Redirects are used to redirect site visitors from one page to another. Redirects are used in case:
- the website moved to another domain, and you want to retain ranking results
- the website transferred from HTTPS to HTTPS protocol
- you need to delete you hide certain parts of the website
- you have duplicate pages which impossible to delete
- you have a website mirror, and you want to redirect to the main mirror
So now, let’s deal with what issues stand behind incorrect redirect implementation. Here are some of them:
- Redirect to 4xx error page.
- Redirect to irrelevant pages / content. Redirect only to the content that meets users’ expectations.
- Endless redirect. It indicates all pages redirecting to themselves and thereby generating an infinite redirect loop. It can occur because of mistake in the htaccess file.
- Redirect blocked by robots.txt. In such case, the URL you are redirecting to will be missed by search engines.
- Redirect with bad URL format in the HTTP response headers.
2.6. Server Response Time
Server response time or TTFB (time to first byte) indicates the time that takes a user’s browser to receive the first byte of the content. Slow server response time is one possible cause for long page loading. Users won’t wait long until the page displays at least something meaningful or something enough for engagement.

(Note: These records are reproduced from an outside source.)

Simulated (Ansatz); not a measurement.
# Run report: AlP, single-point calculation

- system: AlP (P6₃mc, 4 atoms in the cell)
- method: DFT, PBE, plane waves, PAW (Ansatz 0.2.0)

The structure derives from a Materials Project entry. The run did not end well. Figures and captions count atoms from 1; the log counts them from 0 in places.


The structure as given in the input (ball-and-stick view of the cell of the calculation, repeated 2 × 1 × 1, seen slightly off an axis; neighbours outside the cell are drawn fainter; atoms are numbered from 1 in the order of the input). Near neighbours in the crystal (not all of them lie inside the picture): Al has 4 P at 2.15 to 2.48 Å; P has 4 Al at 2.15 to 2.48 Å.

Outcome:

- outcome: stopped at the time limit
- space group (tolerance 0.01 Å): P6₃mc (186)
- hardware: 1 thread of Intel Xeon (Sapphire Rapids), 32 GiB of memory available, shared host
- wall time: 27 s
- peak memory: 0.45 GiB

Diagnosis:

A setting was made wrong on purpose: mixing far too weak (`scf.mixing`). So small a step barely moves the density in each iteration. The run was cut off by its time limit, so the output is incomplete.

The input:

Google has included page speed as a ranking factor for both mobile pages and ads. If your pages load slowly, it will reduce your ad quality score, and the speed of your site on mobile will affect your overall SEO ranking.
In the wake of Google’s Page Experience Update, Core Web Vitals, which include website speed and overall performance, are gaining more urgency. You can conduct checks for these metrics straight in the Netpeak Checker program. Upload URLs, tick corresponding parameters and let it roll.
2.7. Website Structure
The website structure for search robots is links within the website. Search engines crawl your website by following links, internal and external. The website structure should be reflected in the navigation of your website. Also, it participates in the distribution of link equity. A website with the correct structure is more likely to get to the first positions in the search results.
The website structure basic requirements are:
- It has easy navigation: breadcrumbs on the page, ancillary blocks, etc.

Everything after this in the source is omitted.